It’s worth keeping in mind through the comparison that this isn’t the fairest fight. Disney Dreamlight Valley is still in early access, whilst Animal Crossing: New Horizons has been out for two years and received significant updates. It’s only the start of our journey with Disney Dreamlight Valley, but there’s still plenty to unpack. Another thing to consider is what platforms you have access to. Animal Crossing is only available on Nintendo Switch, whilst Disney Dreamlight Valley is available on Switch, PlayStation 4/5, Xbox One, Xbox Series X/S and PC. Now without wasting any more time, let’s compare!
Both Disney Dreamlight Valley and Animal Crossing use a cute cartoonish art style, but there are some differences. Firstly, things are much more realistically proportioned in Disney Dreamlight Valley. Characters from classic Disney and Pixar movies appear almost exactly as they did in the films, because the art style of the game fits them perfectly. The cartoon-like art of humanoid characters is somewhat reminiscent of The Sims 4. This contrasts with the heavily stylized and iconic visuals of Animal Crossing. Characters in Animal Crossing have big heads, short limbs and rounded joints, for a chibi appearance.
The settings of these games are very different too. Disney Dreamlight Valley has a variety of biomes, such as a Moana-inspired beach, or a Frozen-inspired tundra. This is compared to Animal Crossing which only has one main island. The island does change appearance with the seasons however, whereas Disney Dreamlight Valley’s areas stay the same.
In terms of perspective, Animal Crossing is played top-down mostly, so you’re seeing the action from a high angle. The camera is mostly locked here, as your island has a ‘rolling-log’ style effect where things at the edge of your view begin to sink below the horizon as you walk away from them. Due to this, Animal Crossing players can mostly only see the front and side of their buildings. Disney Dreamlight Valley on the other hand has a more immersive and traditional camera experience, where players can freely rotate the camera to look all around their valley.
As life simulation games, Disney Dreamlight Valley and Animal Crossing both heavily focus on daily life in a cozy environment. You will be cleaning up mess from your scenic areas, interacting with wildlife, fishing and hanging out with your neighbors. Both of these games are tied to the real world time, with day and night events happening simultaneously to the real world.
This does ask a lot of some players to be present on the game at times when they may be occupied in the world world. One difference within this mechanic is that Disney Dreamlight Valley does not tie real world seasons to wildlife such as the collection of plants and fish though, so for players who are more restricted with play times it may be a better choice. In Animal Crossing, a full collection of fish will involve actively playing the game in every season of the year.

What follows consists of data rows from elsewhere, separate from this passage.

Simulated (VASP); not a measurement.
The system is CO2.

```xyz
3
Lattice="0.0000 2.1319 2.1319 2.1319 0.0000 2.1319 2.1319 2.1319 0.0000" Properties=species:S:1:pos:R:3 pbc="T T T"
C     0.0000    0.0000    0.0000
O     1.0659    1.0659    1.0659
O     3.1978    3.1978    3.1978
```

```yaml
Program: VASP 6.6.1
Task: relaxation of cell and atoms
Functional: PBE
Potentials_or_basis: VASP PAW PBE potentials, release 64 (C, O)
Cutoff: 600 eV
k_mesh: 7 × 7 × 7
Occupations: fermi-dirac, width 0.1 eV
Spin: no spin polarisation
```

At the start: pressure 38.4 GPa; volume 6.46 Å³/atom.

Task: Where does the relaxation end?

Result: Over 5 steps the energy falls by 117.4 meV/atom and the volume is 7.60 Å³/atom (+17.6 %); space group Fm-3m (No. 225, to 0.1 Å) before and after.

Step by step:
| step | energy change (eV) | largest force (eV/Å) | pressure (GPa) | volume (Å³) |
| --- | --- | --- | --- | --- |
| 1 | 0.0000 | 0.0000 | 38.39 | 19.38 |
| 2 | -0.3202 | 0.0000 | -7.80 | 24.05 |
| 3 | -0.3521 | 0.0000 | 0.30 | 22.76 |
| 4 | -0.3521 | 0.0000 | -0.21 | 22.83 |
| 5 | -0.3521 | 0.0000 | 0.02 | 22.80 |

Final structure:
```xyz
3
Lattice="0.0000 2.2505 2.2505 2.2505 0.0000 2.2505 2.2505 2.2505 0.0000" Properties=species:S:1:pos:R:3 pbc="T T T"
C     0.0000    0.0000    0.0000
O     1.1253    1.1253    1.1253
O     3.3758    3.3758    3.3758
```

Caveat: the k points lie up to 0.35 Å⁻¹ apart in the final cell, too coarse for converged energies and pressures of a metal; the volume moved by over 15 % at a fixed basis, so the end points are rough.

Disney Dreamlight Valley utilizes what you collect in an extensive cooking minigame, and eating these meals will restore energy. Energy is used up while exploring the world and doing certain things, such as tending to your crops. In return for this energy expenditure, you must eat your own cooking creations to get yourself revitalised. This is a similar system to Stardew Valley. Farming receives a heavy focus in both using and restoring energy, so gamers who enjoy the farm lifestyle in their gaming will find a lot to enjoy there. In Animal Crossing, farming is a lot less prevalent. It exists and can be used to craft food items, but it’s not necessary for game progression, nor is it as expansive.
In Animal Crossing the gameplay cycle is about having fun, decorating your house and your island, whilst gradually bringing in more residents. There are very mini quests in the form of doing favors for your islanders, completing small achievements for currency, or the overall goal of having a five-star island. This type of game is a better choice for people who want a calmer experience to take at their own pace. The game won’t ask a lot of you, and you can drop in and out as you like without feeling like there are unfinished goals to be completed. You always leave an Animal Crossing play session feeling satisfied, because you probably met a bunch of small goals and earned some rewards just for playing.
The quests system is far more expansive in Disney Dreamlight Valley, where story and characters push the game forwards. The aim of both titles is to ultimately keep earning more characters, but in Disney Dreamlight Valley they bring rewards with them. The heroes and villains you meet bring quest lines, which will unlock real rewards like upgrades, new areas and even more characters.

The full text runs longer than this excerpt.